Councils fail to stop the rot

12th September 1997 at 01:00
Inspectors demand action within a year as eight schools are declared unfit to learn in

The Inspectorate has given black marks to three councils over lack of action in tackling essential school repairs. In reports that provide a snapshot of accommodation inadequacies from Lewis to Lenzie, HMIs express dissatisfaction with responses in eight out of 27 follow-up inspections of schools. They are demanding action within a year.

Four of the schools are in Glasgow, underlining once again the city's school building crisis. The backlog of repairs and maintenance is put at more than Pounds 50 million and council leaders hope for a sizeable chunk of the Pounds 15 million the Government has set aside for "spend to save" initiatives, but this depends on a closures package. They also plan to use up to Pounds 1.7 million to rectify defects highlighted by HMI.

Meanwhile schools like the 800-pupil Hyndland Secondary have to live in the present. Improvements are included in Glasgow's capital plan, but HMI states pointedly: "The school anticipated no action in the immediate future."
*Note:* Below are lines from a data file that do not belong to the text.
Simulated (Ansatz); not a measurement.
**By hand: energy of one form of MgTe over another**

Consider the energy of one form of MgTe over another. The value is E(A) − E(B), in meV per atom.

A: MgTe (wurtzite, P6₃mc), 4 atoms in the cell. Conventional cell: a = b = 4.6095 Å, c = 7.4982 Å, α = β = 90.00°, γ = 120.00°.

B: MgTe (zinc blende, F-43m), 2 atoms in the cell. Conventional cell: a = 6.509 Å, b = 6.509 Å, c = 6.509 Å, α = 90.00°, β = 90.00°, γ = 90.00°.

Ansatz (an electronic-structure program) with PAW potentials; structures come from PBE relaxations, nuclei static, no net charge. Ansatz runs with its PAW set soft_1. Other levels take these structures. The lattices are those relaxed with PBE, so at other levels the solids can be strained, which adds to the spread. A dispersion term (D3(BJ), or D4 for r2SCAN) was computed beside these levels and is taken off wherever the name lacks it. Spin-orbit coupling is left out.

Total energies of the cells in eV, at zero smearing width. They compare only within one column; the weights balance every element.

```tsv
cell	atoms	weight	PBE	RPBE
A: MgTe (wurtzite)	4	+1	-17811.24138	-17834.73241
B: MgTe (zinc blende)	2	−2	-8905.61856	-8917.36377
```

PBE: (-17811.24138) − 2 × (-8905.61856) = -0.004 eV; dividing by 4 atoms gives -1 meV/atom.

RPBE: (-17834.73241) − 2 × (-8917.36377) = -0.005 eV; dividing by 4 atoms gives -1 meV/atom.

The council is also taken to task for failure to comply with recommendations on Drumry primary, which like Hyndland suffered from an invasion by pigeons who have now returned. Work to cordon off three rooms which had been declared unsafe as a result of a fire in 1995 had not been completed, and no repairs had been carried out to ill-fitting windows and doors.

Golfhill primary had only ad hoc repairs to roofing leaks and plans to reroof the school had been continually postponed. There were also problems with heating and the possible relocation in the building of Westercraigs nursery would exacerbate the situation for Golfhill pupils and staff who would have to move into colder areas.

Bishoploch primary remains "in a very poor state" despite repairs to all the broken windows. "The surfaces of external and internal walls were still broken, parts of the playground surface remained dangerous and the temporary classroom in the playground continued to be in a particularly poor condition," the report states.

Problems at two Renfrewshire schools are also highlighted. Parents of children at Houston primary remain concerned about safety as the playground gives open access to the public, while Castlehead High in Paisley still required work on damaged flooring, water leaks, plasterwork and toilets.

The Western Isles, which has frequently been on the receiving end of HMI criticism over the state of school buildings, is again in the dock, over Airidhantuim primary in Lewis. The inspection published in May last year presented the council with a six-point list of urgent health and safety issues.

When HMIs returned to the school in June, they discovered dim lighting in the main corridor had still to be rectified, water was still seeping into a classroom despite action to make it wind and watertight, some sharp edges at head height remained on the outside of the building, flaking paint and fungal growth had not disappeared from the "unpleasant" dining hall, and the playground surface had deteriorated since the inspection despite short-term measures to improve it.

East Dunbartonshire is the final authority to have its knuckles rapped for allowing Lenzie Academy pupils to share access to the grounds with vehicles. Physical education facilities continued to suffer from budget constraints.

Count down to collapse

Glasgow fears a crisis in the late 1990s as buildings with differing life spans deteriorate. The council puts schools into four categories: * Victorian (dating from around 1896), built to last 80 to 100 years.

* Pre-war (built in the 1920s), life expectancy 40 to 80 years.

* From 1956 onwards, designed to last 30 to 40 years.

* 1960s "boom" buildings where major problems arose within 15-30 years.